Waiting on Other Team Members
Wait states built into teams often come from skill silos. When a Front-end Engineer needs something from a Backend Engineer, or an engineer needs a QA person to sign off on something, waits happen. Each of those people represents a skill silo. These skill silos cause queues of work to form between them. Those queues introduce latency. Remove those silos relentlessly. If an engineer needs to test something to complete a story, the next available engineer tests it. If a Front-end engineer needs a change to a backend API and they can make that change, they should. In hiring, you should prefer generalists rather than specialists. You should encourage and support people in branching out into other areas that broaden their skills and reduce silos. Give them the time and reward them for it. Shift the team's mindset from 'my job is to write code' or 'my job is to test' to 'my job is to deliver the product.' Over time, your engineers will stop focusing on getting the work into the next queue and start focusing on getting the work done.

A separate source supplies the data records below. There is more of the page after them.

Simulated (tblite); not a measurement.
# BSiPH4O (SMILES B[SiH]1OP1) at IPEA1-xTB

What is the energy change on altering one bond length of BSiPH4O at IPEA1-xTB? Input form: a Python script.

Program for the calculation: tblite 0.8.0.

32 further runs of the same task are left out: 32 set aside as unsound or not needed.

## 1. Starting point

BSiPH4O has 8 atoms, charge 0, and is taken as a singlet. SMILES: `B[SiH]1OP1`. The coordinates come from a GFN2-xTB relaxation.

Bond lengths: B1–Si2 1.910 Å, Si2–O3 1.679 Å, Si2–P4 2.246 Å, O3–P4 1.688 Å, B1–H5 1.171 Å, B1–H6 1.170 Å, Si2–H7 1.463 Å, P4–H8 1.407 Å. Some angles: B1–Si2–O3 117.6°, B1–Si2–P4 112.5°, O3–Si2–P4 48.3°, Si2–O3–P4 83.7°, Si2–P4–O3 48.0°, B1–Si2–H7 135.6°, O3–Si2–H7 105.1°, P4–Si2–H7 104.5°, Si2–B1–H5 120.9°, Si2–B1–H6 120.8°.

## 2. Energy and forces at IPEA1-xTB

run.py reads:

Another insidious source of latency is when an engineer becomes an owner of a part of the codebase. Inevitably, the team starts routing changes through that person. They become a bottleneck to anything done. When you hear 'We can't deliver that because Joe is on vacation' or 'We won't be able to deliver that for two weeks because Bhargavi is working on something else,' you know you have this problem. That person does know the codebase, and they can do work in that part of the codebase faster than anyone else. So it always feels quicker for that engineer to work on the area of the codebase. Unfortunately, it kills you in the end because it introduces a bottleneck and a new queue. Make sure that no single engineer owns any single part of the codebase. When work on a particular area comes up, other engineers on the team need to pick it up. In my experience, you have to push that change and foster the team's ownership mindset. Your manager is the driver here. They should drive by managing the flow of work to such that engineers pick up work in unfamiliar areas of the codebase. On-call rotations can also help a lot with this.
Waiting on Other Teams
No matter how good you are, how great your teams are, or how minimal those dependencies are, hard dependencies between teams kill productivity. Teams are never fully aligned, they always have competing priorities, and those priorities will not align. You are deluding yourself if you believe otherwise. Dig in, look at the data, and recognize the reality. The only fix is to remove those hard dependencies. Attack them as if they were spreaders of the plague and your survival depended on it because, in many ways, it does. Create hard boundaries between teams. Ensure your team's own full vertices from the infrastructure up through the UI. Where you can't do that, create well defined, well-managed APIs with a robust schema between teams.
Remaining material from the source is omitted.